Skip to content

Student Proposal: Integrating performance improvements from the Elm compiler into elm-format #13

@emmabastas

Description

@emmabastas

Integrating performance improvements from the Elm compiler into elm-format

Edit1: Added section Relevant parsec API
Edit2: Updated section Benefits and Requirements to reflect some of the points of feedback
Edit3: Updated Timeline after feedback.
Edit4: Final edit before submitting proposal.

Name: Emma Bastås
Name in Elm Slack: @emmabastas
Email: [email protected]

Summary

Elm's de-facto standard source code formatter elm-format is based on Elm's 0.15 compiler parsing code. Since Elm 0.19 the compilers parsing code has been rewritten to eliminate the dependency on parsec and indents for parsing and to greatly improve performance. elm-format has however diverged from the compiler to the point where integrating this rewrite is nontrivial. The end goal of this project is to integrate the performance improvements from the 0.19 compiler into elm-format.

How will I achieve this

  1. Replace elm-format's dependency on parsec with an adapter layer that implements the relevant parsec API on top of the compilers new parser API
  2. Incrementally migrate elm-format to use the new parsing API directly instead of via the adapter layer. Does not need to be fully completed.
  3. Benchmark elm-format before and after change. There is already strong evidence from the compiler rewrite that there will be a performance improvement, and this project will have other benefits regardless, so benchmarking is not super important and can be considered optional.

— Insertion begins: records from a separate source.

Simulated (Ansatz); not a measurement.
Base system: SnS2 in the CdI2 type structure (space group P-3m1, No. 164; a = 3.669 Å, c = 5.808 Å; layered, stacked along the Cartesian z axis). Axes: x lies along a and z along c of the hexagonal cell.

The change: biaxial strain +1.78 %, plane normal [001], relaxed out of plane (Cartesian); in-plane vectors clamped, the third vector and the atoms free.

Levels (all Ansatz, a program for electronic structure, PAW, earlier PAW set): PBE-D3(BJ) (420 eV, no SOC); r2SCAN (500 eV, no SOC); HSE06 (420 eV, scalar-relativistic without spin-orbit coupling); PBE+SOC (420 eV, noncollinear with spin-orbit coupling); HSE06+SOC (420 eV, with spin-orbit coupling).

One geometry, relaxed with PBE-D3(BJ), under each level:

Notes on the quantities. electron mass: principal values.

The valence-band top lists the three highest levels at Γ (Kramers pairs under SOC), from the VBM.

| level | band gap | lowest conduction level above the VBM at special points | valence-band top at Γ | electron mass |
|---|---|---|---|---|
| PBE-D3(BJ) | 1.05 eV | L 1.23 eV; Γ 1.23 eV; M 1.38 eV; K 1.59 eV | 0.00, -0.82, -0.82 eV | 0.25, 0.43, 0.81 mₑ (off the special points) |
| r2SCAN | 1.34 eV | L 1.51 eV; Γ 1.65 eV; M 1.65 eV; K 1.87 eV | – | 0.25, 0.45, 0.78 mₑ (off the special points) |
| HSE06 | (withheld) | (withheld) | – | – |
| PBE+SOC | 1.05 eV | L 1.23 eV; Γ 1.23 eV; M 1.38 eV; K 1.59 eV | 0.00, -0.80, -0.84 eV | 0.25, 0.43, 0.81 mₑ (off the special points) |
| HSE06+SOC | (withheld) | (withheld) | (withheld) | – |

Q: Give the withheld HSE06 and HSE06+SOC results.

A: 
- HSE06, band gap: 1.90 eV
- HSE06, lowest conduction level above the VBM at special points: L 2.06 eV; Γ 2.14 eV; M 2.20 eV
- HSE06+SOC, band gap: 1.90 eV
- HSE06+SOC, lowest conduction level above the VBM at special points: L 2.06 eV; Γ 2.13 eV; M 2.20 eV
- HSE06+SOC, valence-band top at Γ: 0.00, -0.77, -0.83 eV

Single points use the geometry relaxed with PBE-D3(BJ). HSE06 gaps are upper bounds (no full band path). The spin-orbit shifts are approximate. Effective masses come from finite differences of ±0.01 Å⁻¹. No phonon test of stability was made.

What will the project focus on

Integrating the performance improvements from the Elm compiler into elm-format. We should be confident that no new bugs are introduced and the code should be relatively clean and maintainable.

Benefits

elm-format is an integral part of the experience of Elm and is basically used universally within the community. This widespread adoption has a major benefit; how Elm code should be formatted becomes a none-issue. To ensure that elm-format remains this widely used it has to be strictly better than not using a formatter and performance is a part of that, no one should ever have to consider not using elm-format out of performance concerns. This project will help with that. Another benefit is that having elm-format and the compiler share as much of the codebase as possible (within reason) is good for maintainability. Future changes to the compilers parsing logic will be easier to integrate.

Timeline

Week 20-22 - Community bonding

Get to know mentor and other relevant community members. Figure out how we'd like to do our meetings (I would prefer regular meetings at fixed dates & times), how often, how long, what to discuss etc, what do we expect of one another? Refine goals, focuses and timeline. Discuss procedures for submitting code, testing, style etc. Most importantly: have a good time, build trust and lay the foundation for a healthy, frustration free mentor-student relationship.

Week 23 & 24

During week 23 my university does it's semester evaluations, which usually makes this a very intense week. Therefore I have planned to not do as much work on GSOC for this week. Any time lost will of course be compensated for during the subsequent weeks.

Get familiar with how elm-format and the Elm compiler does it's parsing. Develop an intuitive understanding of parsec/indents (Text.Parsec.Prim and Text.Parsec.Indent strike me as the most important modules) and the Elm compilers Primitives.hs, and how they differ, write it down in a document. Look at the relevant parsec API in more detail, are there declarations from parsec that look like they could be particularity difficult to implement? Detail that in a document.

After these two weeks I have produced a document detailing the key differences between parsec and Primitives.hs, and important/problematic parsec functions. I and the mentor agree on a rough order and manner in which to implement the wrapper layer. I assign subgoals to the week 25-28 block. I have written a sort of skeleton for the wrapper module(s) with all the declarations needed for elm-format to compile without parsec and indents in place, all of the functions bodies being error "todo".

Week 25-28

Implement the adapter layer for the compilers parsing code i.e replace all the error "todo" bodies with a suitable implementation. All tests are passing and we are confident that elm-format behaves the same as before.
This block will have been split further during week 24, when more details about the work that will need to be done is known.

Week 29 & 30

Incrementally migrate elm-format to use the new parsing API directly instead of via the adapter layer. This migration doesn't necessarily have to be completed fully.

Week 31

This weeks is a buffer for schedule overruns.
If there are no overruns then this week can be used for various things, refactoring code, perform a simple benchmark before and after this project, or continue with the work done during weeks 29 & 30.

Week X

Reserved for a potential vacation, date not yet decided. During this week I would not be able to do any work or be contacted (no internet). Planning to have a date set before the bonding period starts. The hours of work lost on this week would be compensated for during all of the other weeks.

Goals

  • elm-format's parsers uses the parser API from the compiler via the adapter layer instead of parsec and indents.
  • The dependency on parsec and indents can be removed.
  • No new bugs are introduced.
  • Code is relatively clean and maintainable.
  • (optional) Parsers use the new parser API directly of the adapter layer. The adapter layer can be removed.

Requirements

GHC, Cabal and other Haskell related programs.

Relevant parsec API

Here's a list of all of the declarations from parsec and indents that elm-format makes use of. Instance declarations not included.

Text.Parsec.Pos

  • SourceName
  • SourcePos
  • sourceLine
  • sourceColumn

Text.Parsec.Error

  • Message
  • ParseError
  • errorPos
  • errorMessages

Text.Parsec.Prim

  • ParsecT
  • Stream
  • (<?>)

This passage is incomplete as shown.